HAIRIS by Goncalves et al. (2011b), uses mode delineation for segmentation, while the method published in Goncalves et al. (2011a) uses the Otsu thresholding approach for segmentation. These segmentation methods are straightforward and are often affected by noise. In our method, the use of kernel density estimation for edge detection followed by watershed segmentation is advantageous in the sense that it is robust to noise and produces closed regions. Methods like HAIRIS, require a separate pre-filtering process/algorithm for noise reduction, which may reduce the accuracy of registration, because of the blurring of edges and/or boundaries of objects. Our method handles the effect of noise implicitly using the parameters of parzen kernel density edge estimation and the h-minima transform. HAIRIS was modeled to address only additive noise, hence the possibility of failing in presence of other type of noise. Our experiments using a simulated additive noise on synthetic images, showed that by adjusting the parameter of h-minima transform, the effect of noise is minimized.

Dare and Dowman (2001)’s method for automatic feature-based registration of SAR and SPOT images involves an initial manual selection of control points, approximate registration using patch matching, before finding the final accurate registration using edge matching. The possible downsides of this method and how our method is able to address them are enumerated as follows; first, the use of manual control points may be a laborious task especially in a large dataset, such as the UCSB and USGS datasets having a total of 35 pairs of images. Even choosing a minimum of four pairs of points for each pair of images, will amount to 4 × 35 × 2, i.e., 280 control points in our experiments. Secondly, in the approximate registration using patch extraction and matching, thresholding, homogeneous and region growing segmentation algorithms were used for patch extraction. One of the drawbacks of these segmentation approaches is that they are task specific. But our use of watershed segmentation using Parzen kernel density estimation, and accompanied by the h-minima morphological image transformation enable us to estimate range of parameter values based on the physical characteristics such as intensity contrast, spatial and spectral resolution. This helps to produce stable results in multiple sensor and multispectral image registration.

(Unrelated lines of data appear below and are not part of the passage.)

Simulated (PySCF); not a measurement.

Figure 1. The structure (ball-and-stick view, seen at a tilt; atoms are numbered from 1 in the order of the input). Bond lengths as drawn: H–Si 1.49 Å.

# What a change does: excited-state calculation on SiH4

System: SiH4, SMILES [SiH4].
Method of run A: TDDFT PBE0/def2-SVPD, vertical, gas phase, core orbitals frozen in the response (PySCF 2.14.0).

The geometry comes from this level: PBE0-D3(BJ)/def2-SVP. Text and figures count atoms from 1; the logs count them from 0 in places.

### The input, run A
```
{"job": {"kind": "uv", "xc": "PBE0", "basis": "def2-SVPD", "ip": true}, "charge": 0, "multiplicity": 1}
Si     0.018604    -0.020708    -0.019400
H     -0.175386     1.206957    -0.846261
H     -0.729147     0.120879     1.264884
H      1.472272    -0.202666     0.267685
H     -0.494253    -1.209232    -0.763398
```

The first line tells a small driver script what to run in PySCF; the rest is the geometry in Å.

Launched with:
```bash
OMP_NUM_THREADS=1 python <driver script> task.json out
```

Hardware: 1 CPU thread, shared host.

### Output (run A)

Joint feature extraction proposed in our work has the capability of producing distinctive regions that would yield optimal matches. The feature descriptor, whose components are area, perimeter length and width, and the height of minimum bounding rectangle used in the method proposed by Dare and Dowman (2001), or the area, axis ratio, perimeter and fractal dimension, as used in HAIRIS, may not work as well as the joint feature descriptors SRID.RFD.CD and SRID.SGSD would, because global shape features alone are less discriminant than joint intensity and shape, as we observed from the results of the SGSD method.

Han et al. (2017)’s method makes the assumption that images to be registered have been moderately aligned. Thus could imply that it may not work effectively for extensive misalignments. This also suggests that the user has manually or interactively generated a priori information on the geometric variations between the reference and input images to be registered. On the other hand, our method may address extensive geometric (rotation and translation) misalignments that are occurring in UCSB dataset, for example.

Another advantage of our method is that the segmentation stage produces closed regions, but the contour-based approach by Li et al. (1995) produced both closed and open regions/contours which may reduce the effectiveness of feature extraction and matching. This may lead to difficulties in finding correspondences between regions.

5. Conclusion

In this work, we introduced a segmentation-based registration method for remote sensing imagery. We proposed region-based descriptors and a joint matching cost function for image registration. The region-based descriptors are joint standardized regional intensity and regional Fourier descriptors obtained using centroid distance shape signature (SRID.RFD.CD), and joint standardized region intensity and global shape descriptor (SRID.SGSD). Our joint matching cost function is a weighted combination of Euclidean distances.

In the image segmentation stage, we employ non-parametric kernel density edge estimation and morphological reconstruction before applying the watershed transform to reduce over-segmentation. We also apply intensity histogram matching, in the pre-processing stage, to address sensor variations between two the pairs of images.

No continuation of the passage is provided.